But the picture isn’t all rosy. The same research shows that people are worried. They’re uneasy about inaccurate information, about whether the advice is actually meant for them, and about handing over their data with no real visibility of what happens next. Those concerns are justified. AI tools often feel like they’re built for the mythical “average user” ( if you’ve followed my work for long enough, you’ll know how much phrases like ‘average user’ and ‘normal person’ annoy me!) and if you fall outside that mould because you’re disabled, your income varies, you’re caring for someone, you’re older, or you’re digitally excluded, the advice can become irrelevant at best, and harmful at worst.
In financial inclusion, we talk a lot about access to banking, credit, insurance, and support, but in our digital age, it’s also key to recognise that we now also need to be talking about digital inclusion. You can’t separate the two anymore. If AI is becoming a standard part of money management, then the way these tools are designed will shape who gets left out.

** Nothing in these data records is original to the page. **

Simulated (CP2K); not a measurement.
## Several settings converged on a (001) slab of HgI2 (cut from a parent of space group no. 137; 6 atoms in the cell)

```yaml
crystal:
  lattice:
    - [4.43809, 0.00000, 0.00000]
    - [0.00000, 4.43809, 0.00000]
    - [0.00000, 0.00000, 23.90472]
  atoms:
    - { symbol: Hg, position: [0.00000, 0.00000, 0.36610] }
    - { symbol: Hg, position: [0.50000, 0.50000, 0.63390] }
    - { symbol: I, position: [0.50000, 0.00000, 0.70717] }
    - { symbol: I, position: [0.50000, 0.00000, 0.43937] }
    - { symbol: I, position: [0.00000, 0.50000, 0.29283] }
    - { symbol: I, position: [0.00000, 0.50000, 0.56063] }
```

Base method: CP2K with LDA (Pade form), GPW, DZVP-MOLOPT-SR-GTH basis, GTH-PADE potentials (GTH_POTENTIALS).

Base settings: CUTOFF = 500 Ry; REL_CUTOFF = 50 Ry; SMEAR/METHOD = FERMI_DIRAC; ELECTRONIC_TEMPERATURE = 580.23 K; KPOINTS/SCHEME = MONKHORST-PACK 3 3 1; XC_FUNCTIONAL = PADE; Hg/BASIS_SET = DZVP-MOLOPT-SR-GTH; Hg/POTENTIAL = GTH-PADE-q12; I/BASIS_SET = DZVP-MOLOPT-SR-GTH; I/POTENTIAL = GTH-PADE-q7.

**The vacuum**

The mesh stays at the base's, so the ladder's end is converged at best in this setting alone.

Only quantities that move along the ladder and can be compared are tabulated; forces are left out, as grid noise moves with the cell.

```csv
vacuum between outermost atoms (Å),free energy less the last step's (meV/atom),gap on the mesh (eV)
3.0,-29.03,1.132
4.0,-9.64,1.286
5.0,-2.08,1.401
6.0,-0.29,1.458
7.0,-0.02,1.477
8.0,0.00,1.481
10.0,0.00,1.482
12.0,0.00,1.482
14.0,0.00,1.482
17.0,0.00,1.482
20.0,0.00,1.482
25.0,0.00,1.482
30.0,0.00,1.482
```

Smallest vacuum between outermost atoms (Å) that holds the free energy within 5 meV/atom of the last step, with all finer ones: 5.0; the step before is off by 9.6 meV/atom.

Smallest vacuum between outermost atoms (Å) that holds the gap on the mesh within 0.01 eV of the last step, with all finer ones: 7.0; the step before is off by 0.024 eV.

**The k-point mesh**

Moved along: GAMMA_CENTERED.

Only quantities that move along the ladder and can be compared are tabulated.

There’s real potential here. I am a true believer in the potential of AI as an equaliser for disabled people, and access to financial services. AI could help people who haven’t had access to personalised advice. It could support disabled people who face higher living costs and need approaches that actually reflect their reality. It could make it easier for people to understand what’s going on with their finances without needing a degree in economics. And it could help close some of the gaps the Government’s Financial Inclusion Strategy is trying to address, especially around confidence and capability.
AI doesn’t sleep, it isn’t constrained to 9-5pm, it doesn’t require you to take multiple buses and navigate streets to a branch that if it’s even open, may not be able to provide the hearing loop needed to listen well, or have someone on hand who has the time and understanding to explain something that can feel emotionally charged and complex. AI doesn’t judge you (at least, not outwardly, where you feel like you’re divulging secrets or feel shame- AI certainly involves a huge amount of bias in built.)
So we’re seeing people turn to it as an easy, accessible, beginner friendly, non -judgemental tool to financial literacy. To see an increase in confidence and capability though, will only happen if the design is intentional. If a budgeting tool doesn’t work with assistive tech, it’s not inclusive. If it can’t interpret irregular income or disability-related spending, it’s not useful. If it assumes everyone has the same devices, the same connection, or the same digital skills, it’s replicating the same exclusions we already see in the financial system. And if there’s no clear way to move from an AI conversation to a human one, then it’s not good enough for people whose situations are complex.
What I’d like to see is much more scrutiny of what’s under the hood. How diverse are the datasets? Are disabled people involved in testing? Do these tools actually reflect the lives of people who’ve been historically excluded from financial stability? Do they make things easier or add another barrier?
The truth is, AI could move the dial on financial inclusion. But it won’t do that passively. It needs inclusive design, accessible interfaces, human-centred thinking, and accountability baked in from the start. And it needs banks, fintechs, government, regulators and disabled people themselves working together, not replicating the old “design it first, include people later” problem.
I’m hopeful, but only because the conversation is shifting. We’re starting to see financial services connect AI, accessibility, and inclusion rather than treating them as separate issues and I look forward to seeing where this conversation goes in the next few months, let alone the next few years. Even within the slow-paced world of financial regulation and adoption of new technology, we’re seeing this conversation move at a rapid pace.